Friday, September 24, 2010
A really hard Eight
Remind me never again to try to introduce my wife to Paul Thomas Anderson's Hard Eight with noisy gardeners and barking dogs outside, a fussy baby in her arms and in the swing, and a talkative grandmother making regular and weird observations about the movie.
That's a joke, because Monday's specific set of circumstances will never come up again. But neither will the opportunity to introduce her to Hard Eight. That's already been ruined.
I have sometimes called Hard Eight, Anderson's first feature, my favorite Anderson film. That was almost certainly excess praise, especially since I'd seen it only once at the time I made the claim. I haven't repeated that assertion since seeing There Will Be Blood, but I obviously did make that assertion in the post Boogie Nights and Magnolia era -- since I saw both before I saw Hard Eight. My second viewing reminded me that it's a small but very good film.
However, I don't know how anyone else present could have possibly reached that conclusion, with all the hubbub in our environment, some of which they themselves were creating. Which is a shame, because my wife is a huge Anderson fan -- this was his only film she hadn't seen.
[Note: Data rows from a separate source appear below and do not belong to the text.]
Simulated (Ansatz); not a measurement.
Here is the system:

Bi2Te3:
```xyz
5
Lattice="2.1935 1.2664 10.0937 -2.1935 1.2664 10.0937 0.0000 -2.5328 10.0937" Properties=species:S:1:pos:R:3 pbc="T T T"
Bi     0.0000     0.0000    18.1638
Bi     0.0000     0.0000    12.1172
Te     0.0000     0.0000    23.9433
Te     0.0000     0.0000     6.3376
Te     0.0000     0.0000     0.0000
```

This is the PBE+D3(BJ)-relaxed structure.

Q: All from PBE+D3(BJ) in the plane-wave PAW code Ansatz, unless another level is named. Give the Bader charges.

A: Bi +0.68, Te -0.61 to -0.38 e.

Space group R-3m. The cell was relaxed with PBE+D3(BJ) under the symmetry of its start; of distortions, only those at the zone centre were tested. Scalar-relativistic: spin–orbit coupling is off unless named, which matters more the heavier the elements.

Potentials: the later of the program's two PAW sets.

First it was the gardeners. Our landlord hires a team of gardeners to come shred up the property at least once a week. I say "shred" because I don't think they're actually trained gardeners with a genuine aptitude for horticulture. They just know how to operate the equipment -- the louder, the better. They leave the things they trim looking raw and exposed, maiming them with their brutish ways. The thing that galls me most, however, is that this one guy finishes the experience by making a call on his cell phone and just aimlessly spraying the lawn with his hose for the length of the call, leaving the place a boggy marsh and wasting tons of water.
So yeah, they were leaf-blowing and tree-mangling for the film's first 45 minutes.
Then it was my son Jasper's turn to become all fussy. He wouldn't quiet down. We'd put him in the swing, but he wasn't allowing himself to be soothed by it. So my wife would go over and tend to him, but tell us not to pause the movie, even if she weren't looking at the screen for two or three minutes at a time. And here's where my wife and I have a philosophical impasse. I get stressed out if she doesn't look at the screen enough, thereby missing crucial visual information, of which there is plenty communicated in Hard Eight -- but she gets stressed out if she asks me not to pause the movie, but I insist on pausing it because I don't want her viewing compromised. So I basically had to check my instincts and allow her to be as distracted by our son as she wanted to be, even if it meant her appreciation of the film was being fatally damaged.
Then it was the neighbors' dogs turn to be spooked by anything and everything in their environment. They are famous for standing at the fence, staring out at the street, begging anyone or anything to give them an excuse to create a ruckus. Usually this is when their owners aren't home, which was almost certainly the case this past Monday. So they would woof it up for 15 to 20 seconds, and then stop. And then just when you thought they had become placid and contained, something else would stimulate them and they'd get going again. This was all the more stressful for me because by this point, I had my son in my arms and was standing behind my mother, bouncing him as much as I could to contain his fussing. As the only one who had already seen the movie, I didn't care about whether I had an uninterrupted viewing, but I wanted everyone else to see in it what I saw in it, and that was rapidly seeming impossible.
The final obstacle was my mom herself. This being the first movie she and I watched together on the trip, it reminded me that she will one day make an excellent example of the senior citizen who goes to the theater and theorizes aloud to her viewing companion, irrespective of who it may or may not be bothering. She wasn't talking constantly, and she did seem to pick her moments. But the comments she made were bizarre indeed. One joke my wife and I have had on this trip is how she's fixated by the idea that she doesn't like John C. Reilly because she thinks he's ugly. She made at least one reference to that. Then she made a handful of what I would consider fairly obvious interpretations of what was happening, the kind that would prompt a son who was feeling snotty to say something like "Duh." But the weirdest was that she kept failing to understand that the action was taking place in Reno, which a title card early in the film had announced. First she said "I guess this is the kind of thing that happens in Vegas." I quickly corrected with "Reno," but I don't think she heard because later on, when Philip Baker Hall's character is trying to suggest a location where Reilly and Gwyneth Paltrow should go on the run, my mom decided to join in the conversation. "How about Vegas?" Reilly asks, and Hall immediately rejoins with "No, God no, don't go to Vegas." "Reno!" my mom suggested, as if the actors might hear her suggestion. I just bit my tongue this time, and probably rolled my eyes.
Both my wife and my mother said they enjoyed the movie. I wasn't particularly concerned with what my mother thought. We had a weird argument the next day about the next film we watched -- Kissing Jessica Stein, a favorite from my collection -- which essentially caused me to write off her ability to interpret even the simplest films correctly.
But I would have really liked it if my wife could have embraced this film, the way I know she would have without the gardeners, dogs, baby and mother-in-law.
Oh well. It's just one film. You can't win 'em all. Onward and upward.